The top toolbar aspect of the extension is nothing new as we’ve already seen other extensions offer similar functionality. Basically the toolbar provides a quick glance at how many Diggs and comments the page you’re currently visiting has.

The real power, however, comes from the notification system that it includes. When a new story is posted you’ll see a popup notification window in “near real-time.” Similarly you can also receive notifications for when your friends post new articles. Here’s an explanation by Kevin Rose on how it all works:

My only pet peeve is that when I click the “Digg It” button I shouldn’t be taken to the Digg page. The action should happen instantaneously without the Digg site having to load. If I wanted to go to the Digg page I’d just click the link for the comments.

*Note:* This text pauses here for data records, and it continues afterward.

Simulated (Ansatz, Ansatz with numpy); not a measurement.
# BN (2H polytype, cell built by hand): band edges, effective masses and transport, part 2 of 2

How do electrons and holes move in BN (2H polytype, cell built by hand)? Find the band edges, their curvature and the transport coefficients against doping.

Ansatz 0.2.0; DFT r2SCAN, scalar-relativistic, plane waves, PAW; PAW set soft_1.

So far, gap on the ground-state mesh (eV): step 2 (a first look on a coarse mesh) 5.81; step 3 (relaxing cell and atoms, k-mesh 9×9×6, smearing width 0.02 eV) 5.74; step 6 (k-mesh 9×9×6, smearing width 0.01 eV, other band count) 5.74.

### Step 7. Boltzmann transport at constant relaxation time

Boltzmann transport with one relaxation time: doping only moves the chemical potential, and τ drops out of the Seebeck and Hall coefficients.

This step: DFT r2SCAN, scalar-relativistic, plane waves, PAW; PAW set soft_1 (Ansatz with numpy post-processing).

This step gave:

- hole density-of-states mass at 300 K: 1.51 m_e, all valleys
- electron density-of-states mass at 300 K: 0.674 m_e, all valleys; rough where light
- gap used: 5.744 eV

–Eliminating the Need for the Digg Toolbar–

I don’t need another toolbar in my browser, and I’m sure that will be addressed in a future version of the extension. There’s an easy work around though. Go to View -> Toolbars -> Customize, and drag any of the objects from the Digg toolbar onto another toolbar. Here’s what it looks like when I dragged the two primary items up onto the Menu bar:

digg toolbar moved.png

I don’t recommend dragging the Digg menu item from the Digg toolbar up there, otherwise it will stretch out the images a lot on those buttons. They still get a little stretched out, but it’s not as bad as it would be if you dragged that button up to the top.

–Digg is “Above” Other Firefox Developers–

There’s just one thing that I, as a Firefox extension developer myself, find a bit frustrating. Digg is apparently being given special treatment on the Mozilla Add-ons site considering that their extension has been out less than 3-days, and it is no longer experimental. Extension editors/moderators are supposed to examine user reviews to determine whether an add-on should make it out of the Sandbox. Interestingly enough the Digg extension was made publicly available before they even had a single review.

Yet our extension, CyberSearch, has 47 reviews (thanks everyone!) than theirs and it is still stuck in the Sandbox after over a month. I know the editors are overloaded, but I think they need to keep a fair playing field. Stuff like this is pretty discouraging for developers.